Development Watch: 151 Carroll Street
The old guy walking past us on Carroll Street disparagingly said the word ‘condos’ in response to our question about the future of this site at numbers 149-151. When pressed, he said something about a five-story building, which seems to jibe with the DOB filing. These are going to be some big condos: Six units…
The old guy walking past us on Carroll Street disparagingly said the word ‘condos’ in response to our question about the future of this site at numbers 149-151. When pressed, he said something about a five-story building, which seems to jibe with the DOB filing. These are going to be some big condos: Six units over 11,315 gross square feet. The building will be 58 feet high with 60 feet of street frontage. Neighbors haven’t been too pleased with the construction process. One complaint accuses the contractor of demolishing his retaining wall; others point to early start times and unpermitted weekend work. Any readers live on this block? GMAP BIS
As a developer or GC, if you actually file properly and comply with your DoB permit, then all the calls to 311 or letters from a lawyer dont matter. DoB can inspect, find no violations, and the work continues.
It was quite nice of the developer discussed above to cater a meal for the new neighbors on Wyckoff Street. But if they were violating the permit or undermining a wall, that should get them a pass?

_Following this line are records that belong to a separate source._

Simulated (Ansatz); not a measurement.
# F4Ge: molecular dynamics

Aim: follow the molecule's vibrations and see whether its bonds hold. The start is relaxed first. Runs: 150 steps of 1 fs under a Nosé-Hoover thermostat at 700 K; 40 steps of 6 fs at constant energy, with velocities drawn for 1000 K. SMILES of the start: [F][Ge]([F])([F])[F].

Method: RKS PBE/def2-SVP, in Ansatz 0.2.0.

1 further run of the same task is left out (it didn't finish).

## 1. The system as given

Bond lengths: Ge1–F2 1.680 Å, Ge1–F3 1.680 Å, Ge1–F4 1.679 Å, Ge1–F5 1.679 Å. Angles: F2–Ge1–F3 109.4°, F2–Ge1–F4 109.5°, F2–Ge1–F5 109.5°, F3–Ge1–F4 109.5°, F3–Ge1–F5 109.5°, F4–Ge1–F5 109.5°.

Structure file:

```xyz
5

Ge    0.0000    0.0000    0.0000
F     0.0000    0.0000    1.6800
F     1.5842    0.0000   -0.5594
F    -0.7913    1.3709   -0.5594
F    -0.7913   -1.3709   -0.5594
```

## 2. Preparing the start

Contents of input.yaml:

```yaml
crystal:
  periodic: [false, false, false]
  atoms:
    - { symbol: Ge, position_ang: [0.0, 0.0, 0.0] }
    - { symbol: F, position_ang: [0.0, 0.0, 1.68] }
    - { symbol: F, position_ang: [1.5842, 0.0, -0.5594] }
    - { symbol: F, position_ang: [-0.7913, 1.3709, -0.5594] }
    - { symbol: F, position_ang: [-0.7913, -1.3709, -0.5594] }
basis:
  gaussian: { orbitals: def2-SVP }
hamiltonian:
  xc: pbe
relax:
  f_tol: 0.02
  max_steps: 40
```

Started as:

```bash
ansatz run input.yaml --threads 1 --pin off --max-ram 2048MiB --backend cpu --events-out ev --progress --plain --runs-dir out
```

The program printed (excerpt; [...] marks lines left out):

People have invested their life savings on brownstones and condos/coops in these neighborhoods. They are rightfully wary of new buildings and developers that may build something that can decrease the value of their homes, or create unbearable conditions during construction.
luckily all the lots around my house are full, but that said, people will build on empty lots and neighbors will make there life hell. a person i know is building a townhouse on wyckoff they kicked off the project by having a catered sit down for all the neighbors, talked about the project, made concessions, everyone was happy. Week one, 14 calls to the DOB and a letter from a lawyer saying they had undermined a neighbors wall. No good deed goes unpunished.
Can anyone say professionally certified objections? just as much fun as the real thing with only half the risk. Someone at the DOB looks but no ones knows if they were answered correctly.
I am sure the job will look like a typical half hearted attempt at moderism. Look at this firms previous work and you will see it will look like one of those nondescript newer brooklym developments like on Kings Highway in Midwood.
Fear not, when it starts like this it only goes downhill from there.
Surprising it wasn’t a SCARANO job.
and what about the old lady they basically scared out of her house. Locals are not happy and it is a civil war.
you have NO IDEA. no idea the stone you just over turned here. Its a novel, a movie. a microcosm of Brooklyn.
but it looks like the brick oven pizza place on henry is about to open, after about two years of construction. and in other news, two local henry Street shops have closed due to triple rent hikes from the same landlord.
greedy bastards abound.
Construction is only part of the problem with that developer. Ask the people who live in the building they built on Rapele Street down the block about how the developer managed the building for the first year. It was a Joke.
Does anyone know what’s the deal with the new development on union street just west of smith?
This project is going on under my bedroom window, so I’ll offer the insight I’ve had from there.
While there will always be some grousing when any developer goes into an historic district, this guy has gone out of his way to make things worse at almost every possible opportunity.
Developer, who owns a title company on Court Street, has been contentious from before day one…needlessly cagy with neighbors, secretive about plans, etc.
Site was a garage. Then slowly taken down by hand, then an empty hole for many months. I’ve heard at least one architect was fired from the project. Owner was cited several times for not having safety fences around the hole.
Things went downhill when construction started. There have been issues about recklessly undercutting foundations on both sides of the project, and crew members were trespassing on neighboring properties at all hours – to the point where one guy strung razor wire to keep them out of his yard. Cops were out several times over this.
It also appeared that they had hopped the fence of one building and without permission from the absentee owner were pulling electrical power from an outside plug.
And so on and so on.
In fact this morning they were out running diesel equimpent at 6:30, an hour and a half earlier than they are supposed to have agreed to (not sure if this is in the permit or not, but there was an arrangement).
Workers on site as well as the project higher-ups who’ve appeared on scene have been exceedingly rude and hostile, which doesn’t help matters any.
After all of this, nobody knows what the building is going to look like — a relatively nice and historically appropriate facade like 2 Second Place, or a Williamsburg-style mess like some of the projects going in on the other side of the expressway?
All of which is to say, this goes well beyond your routine neighborhood NIMBY stuff.
Yes. In this new millenium, slacktivism is trendier than actually doing something. It really amplify that holier-than-thou feel-good effect. Try it!
This is one way to “parade.” Welcome to the 21st century.